HumanCellAtlas / ingest-central

Ingest Central is the hub repository for the ingest service
Apache License 2.0
0 stars 1 forks source link

Throw warning when spreadsheet metadata does not get converted to JSON #484

Open malloryfreeberg opened 5 years ago

malloryfreeberg commented 5 years ago

Please discuss with a member of the ingest development team before submitting a suggestion

  1. What problem does the suggested enhancement solve? Please describe.

It is dangerous when metadata in a spreadsheet does not make it into the JSON but the submitter is not made aware of this. For example, for a recently ingested dataset in production, the Publications tab was converted to JSON but not actually incorporated into the project.json document because the tab name "Project - Publication" was not labeled as expected by ingest ("Project - Publications"). The tab was converted to JSON, but not actually added to the project JSON.

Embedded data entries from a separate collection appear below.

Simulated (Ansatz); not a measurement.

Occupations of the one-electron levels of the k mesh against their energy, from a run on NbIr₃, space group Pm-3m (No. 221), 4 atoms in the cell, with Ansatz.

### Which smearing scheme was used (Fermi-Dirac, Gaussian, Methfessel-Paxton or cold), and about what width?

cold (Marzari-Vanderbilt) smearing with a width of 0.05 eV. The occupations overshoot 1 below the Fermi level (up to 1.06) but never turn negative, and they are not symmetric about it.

The result was that the publication metadata was not submitted to the prod data store, but the submitter (wrangler) was not made aware that publication metadata was omitted.

  1. What type of enhancement is this?

Performance, usability

  1. How much benefit do you estimate this enhancement will provide? (High, Medium, Low)

High (we shouldn't omit metadata!)

  1. Please describe a solution

I do not have a technical solution, but I would like to see some sort of warning if any metadata from the spreadsheet does not end up in the final JSON to be submitted.

rdgoite commented 5 years ago

The importer, at the time of writing, works by removing any fields that don't match with the information provided on the module worksheet title. This is done because worksheets are processed in a generic manner such that all worksheets (regardless of whether they're for submittable or module types) are processed like they're submittable. This results in module JSON initially containing elements that don't really belong in them such as the schema URL in the describedBy field.

justincc commented 5 years ago

This has come up before #35

justincc commented 5 years ago

The wrong tab name "Project - Publication" may be due to a bug in generating spreadsheet templates.

MightyAx commented 5 years ago

If the spreadsheet parser could also display warnings as well as error's we could report a warning for any data object that isn't transferred into JSON.

MightyAx commented 5 years ago

As of ingest-client#52 we now throw errors when metadata does not get converted to JSON. But will keep this ticket open to suggest that some errors should actually be warnings under but this should wait until the UI can display errors (and warnings) in a more meaningful way that a list at the top of the page (Perhaps an error tab)